Should you write about real goals or expected goals? A guide for journalists.
From a statistical point of view the result of a football match is almost as much noise as it is signal. This is a fact that is very difficult to square with detailed match reports written in newspapers and the analysis on Saturday night TV. But it is, nonetheless, a fact. A single match result from the Premier League provides only a small amount of insight in to how good the two teams that played actually are.
A mathematical explanation of this can be found directly from the Poisson distribution. Goals in football are Poisson distributed and teams score about 1.4 goals on average. The variance and the mean are equal in the Poisson distribution. So the standard deviation is the square root of 1.4, which is 1.18. Thus the noise (1.18) is only slightly smaller than the signal (1.4). QED.

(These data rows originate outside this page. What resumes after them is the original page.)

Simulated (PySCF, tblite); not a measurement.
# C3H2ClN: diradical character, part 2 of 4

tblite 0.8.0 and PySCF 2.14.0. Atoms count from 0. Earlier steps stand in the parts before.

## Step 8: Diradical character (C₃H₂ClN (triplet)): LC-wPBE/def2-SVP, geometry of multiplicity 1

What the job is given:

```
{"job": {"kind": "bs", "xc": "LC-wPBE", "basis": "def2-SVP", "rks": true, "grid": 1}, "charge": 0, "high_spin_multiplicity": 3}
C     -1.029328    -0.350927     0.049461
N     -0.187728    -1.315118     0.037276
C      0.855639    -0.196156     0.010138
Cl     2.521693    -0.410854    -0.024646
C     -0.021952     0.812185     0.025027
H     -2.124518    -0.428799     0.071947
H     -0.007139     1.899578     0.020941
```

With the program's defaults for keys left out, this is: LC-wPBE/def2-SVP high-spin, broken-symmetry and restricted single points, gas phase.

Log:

If you don’t believe the maths, then just think about the Manchester City and Arsenal victories on Sunday, respectively scoring in the 84th and 98th minute to win. The small number of goals means that matches are decided by narrow margins. The signal (the strongest team) is only slightly stronger than the noise (the fact that anything can happen). QED.
This makes it very difficult to write sensibly about football. People are interested in the latest results, and it would be very boring indeed if journalists wrote “well it was mostly noise”.
It is here that expected goals offer a glimmer of hope. Expected goals are a measure of chances created, and thus give a better measure of the quality of a team during a single match than goals. They typically contain less noise and more signal.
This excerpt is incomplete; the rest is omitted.